David Gelernter sees a gap in understanding between scientists and the public. Credit: Johannes Simon/Getty

US President Donald Trump has met with two rumoured front-runners for the role of White House science adviser.

Trump met with David Gelernter — a computer scientist at Yale University in New Haven, Connecticut, and a critic of liberal academia — on 16 January. And on 13 January, Trump met with William Happer, a physicist at Princeton University in New Jersey who rejects the notion that carbon dioxide emissions from human activities will cause dangerous levels of global warming. Several media reports have identified the two men as contenders for the science-adviser job.

Gelernter told Nature in an e-mail that his meeting with Trump was “wide-ranging & informal”, adding that the president is “not just sharp; he's thoughtful”. Happer says that he did not discuss the science-adviser post with the president, but did speak to him about science and technology.

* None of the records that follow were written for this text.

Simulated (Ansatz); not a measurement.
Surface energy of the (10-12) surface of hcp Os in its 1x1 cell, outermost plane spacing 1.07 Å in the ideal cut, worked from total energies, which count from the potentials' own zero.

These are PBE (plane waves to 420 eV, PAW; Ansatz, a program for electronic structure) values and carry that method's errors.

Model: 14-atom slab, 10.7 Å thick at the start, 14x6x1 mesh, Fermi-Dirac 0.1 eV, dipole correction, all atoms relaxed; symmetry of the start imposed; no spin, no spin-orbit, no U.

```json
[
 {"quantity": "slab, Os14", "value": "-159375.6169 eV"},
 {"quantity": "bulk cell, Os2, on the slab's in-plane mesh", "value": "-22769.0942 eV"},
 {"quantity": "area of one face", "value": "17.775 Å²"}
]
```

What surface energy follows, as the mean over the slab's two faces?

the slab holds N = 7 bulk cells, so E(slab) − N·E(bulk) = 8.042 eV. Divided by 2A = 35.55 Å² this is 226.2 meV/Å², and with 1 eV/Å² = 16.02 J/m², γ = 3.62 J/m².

Still, the meetings have sparked speculation that Trump could soon pick a science adviser who would also lead the White House Office of Science and Technology Policy. Most of the previous presidential science advisers have been physicists — including Barack Obama’s choice, John Holdren.

“The science adviser must cover a huge range of issues, and in order to do that you have to have a very broad set of contacts across the disciplines,” says Andrew Rosenberg, director of the Center for Science and Democracy at the Union of Concerned Scientists in Cambridge, Massachusetts. “If you have someone who is a bit of an iconoclast, it seems unlikely that they would have that ability.”

Science under the lens

Gelernter is a pioneer in the field of parallel processing, in which multiple processors run simultaneously to speed up calculations. In the early 1980s, he helped to develop a parallel-programming system he named Linda, after a star of pornographic films. It became the basis for many subsequent programming systems.

He told Nature that the Trump team has not offered him a job, but added that the next science adviser will face a daunting challenge: not only educating the public about science, but capturing the public imagination.

“The gap between the public & the sciences has grown so gigantic, it's dangerous,” he said. “People rely every day, sometimes every hour, on computers & the net — often without knowing even vaguely how they work. The 'educated public' no longer has the vaguest idea what physics is doing. Which means, in turn, that science & tech will increasingly be the work of an elite priesthood that does exactly what it likes.”

He added: “Science has never been less articulate, less interested in communicating its own excitement and wonder and fascination.”

In his own work, Gelernter has looked to the frontiers of technology. His 1991 book Mirror Worlds (Oxford University Press) imagines computing of the future, and a company he founded in New Haven as Mirror Worlds Technologies later sued Apple for reported patent infringement. In the mid-1990s, Gelernter helped to develop a concept known as lifestreams, meant to sort a person’s information into a time-ordered stream something akin to a Twitter or Facebook feed today.

Being a public face of the future of technology proved dangerous. In 1993, Gelernter was seriously hurt when a package sent by Unabomber Ted Kaczynski exploded in his office.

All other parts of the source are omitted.